Saturday, June 11, 2011

Conversations, Part I

Right now, I'm sitting on my sofa, listening to Ray compose some music. Some birds are singing outside my window. I'm relaxing after cleaning my house, browsing facebook, and having a conversation on chat. A normal Saturday afternoon...kind of.

The person I'm chatting with is a Middle Eastern man. I've asked him the same question that I've been starting to ask a few of my friends here: "What do you think America needs to know about the Middle East and Muslims?"

The answer is always pretty much the same, and this particular man (I'll call him Amir) put it quite succinctly:
"Islam does not promote, sponsor, condone or encourage terrorism or murder."

I asked another person (I'll call him Ahmed) this same question, and though he gave a similar answer, it took a while for him to give it. He said answering that question was useless, that there was no point in trying to make the West believe anything good of the East. I hassled him just a little, in a nice way. In addition to what Amir said, Ahmed answered, "We are not terrorists...we f---ing hate the muslim terrorists." Following this was a long release of frustration about how his part of the world, his religion, his culture, and himself were discriminated against. World events are taken personally, though he himself never personally offended anyone from the other side of the world.

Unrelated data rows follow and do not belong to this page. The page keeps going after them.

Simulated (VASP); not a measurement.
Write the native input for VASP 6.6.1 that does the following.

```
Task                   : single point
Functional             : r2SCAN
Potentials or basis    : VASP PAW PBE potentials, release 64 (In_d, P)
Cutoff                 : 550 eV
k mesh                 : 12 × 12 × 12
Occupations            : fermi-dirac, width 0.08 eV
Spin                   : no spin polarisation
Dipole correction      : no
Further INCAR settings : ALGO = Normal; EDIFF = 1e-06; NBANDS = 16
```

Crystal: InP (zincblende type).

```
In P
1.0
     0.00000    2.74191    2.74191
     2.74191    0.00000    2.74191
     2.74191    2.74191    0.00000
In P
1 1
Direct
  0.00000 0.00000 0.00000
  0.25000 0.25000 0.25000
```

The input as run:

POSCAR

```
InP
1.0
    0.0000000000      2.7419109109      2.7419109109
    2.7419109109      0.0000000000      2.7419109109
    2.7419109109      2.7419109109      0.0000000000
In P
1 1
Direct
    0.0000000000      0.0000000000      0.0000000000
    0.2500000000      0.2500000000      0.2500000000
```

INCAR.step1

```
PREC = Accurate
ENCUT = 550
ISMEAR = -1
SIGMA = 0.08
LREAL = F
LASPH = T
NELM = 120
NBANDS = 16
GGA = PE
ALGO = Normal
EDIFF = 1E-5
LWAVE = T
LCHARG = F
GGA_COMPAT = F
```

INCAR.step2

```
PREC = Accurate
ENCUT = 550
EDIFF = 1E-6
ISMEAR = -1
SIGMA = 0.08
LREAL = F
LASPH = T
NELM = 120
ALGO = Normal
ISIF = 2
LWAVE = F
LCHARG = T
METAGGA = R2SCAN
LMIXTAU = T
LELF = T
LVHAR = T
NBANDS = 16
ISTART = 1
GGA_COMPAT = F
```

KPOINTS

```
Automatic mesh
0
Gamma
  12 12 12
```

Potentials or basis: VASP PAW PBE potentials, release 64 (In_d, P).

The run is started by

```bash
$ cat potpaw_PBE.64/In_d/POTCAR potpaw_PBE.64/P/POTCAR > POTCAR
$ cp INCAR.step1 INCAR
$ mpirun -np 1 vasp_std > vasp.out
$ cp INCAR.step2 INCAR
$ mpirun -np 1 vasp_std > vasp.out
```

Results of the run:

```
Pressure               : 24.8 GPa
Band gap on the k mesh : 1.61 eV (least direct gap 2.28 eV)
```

From the answers to my question, I've been picking up on the same root. When I look a little deeper, I see that my friends, students, neighbors seem to echo the same response: "I didn't do anything wrong. Why am I being punished for something I didn't do?" 

I don't know what it was exactly that made me begin asking my question, and I don't exactly know what to do with the answers except to just listen. I hope that by asking and listening some understanding or compassion might steal its way into places it didn't exist before.  

1 comment:

  1. I think a lot of the misunderstanding and hatred stems from the basic human weakness to be more willing to believe an easy lie than understand a hard truth. I try not to be cynical, but it seems to me that far too many people are intellectually lazy, too lazy to seek knowledge and common ground. I've written some posts on this subject, and I can say that trying to promote understanding doesn't seem to be as popular as it should be.

    BTW, thank you for the comment on my Rabbit Becomes a Jaguar post. I'm very pleased to have your eyes on the page.